They did not have a net negative capital balance, but they apparently had an insufficient net capital balance. I don't know if that was bad data, or what, but the month before and the month after, they had sufficient net capital. http://www.cftc.gov/ucm/groups/public/@financialdataforfcms/documents/file/fcmdata0711.pdf
To be honest, nowadays, that's an afterthought since I've become more concerned with the solvency of these firms. Obviously, I should have acted on it, in hindsight, but with the total lack of transparency and how things are "PR'ed" until the last minute demise, I find it hard to play.

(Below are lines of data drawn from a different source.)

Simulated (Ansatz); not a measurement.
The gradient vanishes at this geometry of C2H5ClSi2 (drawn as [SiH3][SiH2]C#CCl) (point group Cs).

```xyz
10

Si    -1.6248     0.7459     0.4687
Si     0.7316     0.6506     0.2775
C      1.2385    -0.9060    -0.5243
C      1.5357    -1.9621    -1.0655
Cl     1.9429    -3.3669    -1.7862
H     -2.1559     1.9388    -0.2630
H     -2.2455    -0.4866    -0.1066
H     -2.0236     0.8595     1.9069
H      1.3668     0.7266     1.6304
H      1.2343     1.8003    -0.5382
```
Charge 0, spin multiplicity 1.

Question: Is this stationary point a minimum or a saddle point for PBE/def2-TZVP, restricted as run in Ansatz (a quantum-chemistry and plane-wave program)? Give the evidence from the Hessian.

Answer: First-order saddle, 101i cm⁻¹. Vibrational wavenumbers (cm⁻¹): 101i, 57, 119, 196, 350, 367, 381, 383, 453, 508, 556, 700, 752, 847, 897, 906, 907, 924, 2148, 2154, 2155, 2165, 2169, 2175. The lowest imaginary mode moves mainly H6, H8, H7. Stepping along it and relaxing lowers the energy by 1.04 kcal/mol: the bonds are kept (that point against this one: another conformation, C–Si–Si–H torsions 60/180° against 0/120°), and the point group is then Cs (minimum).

Well considering their leverage, whatever the marks might have been on the date of reporting could have led to alot of fluctuation. It would be helpful if a guy who knew the in's and out's of the accounting chimed in. You have to remember that there was alot of noise about a bond offering within a few weeks of that data coming out. If I remember correctly, there was also the strange kicker about Corzine leaving (for presumably the Treasury post) and the interest rate adjustments.
the ironic Corzine clause http://online.wsj.com/article/SB10001424053111903341404576484211245963554.html
You can read the shareholder letters where he outlines his opinion and position to go long Euro debt because he has the expertise from Goldman and politics. No real reason for him to do time but civil suits are in order.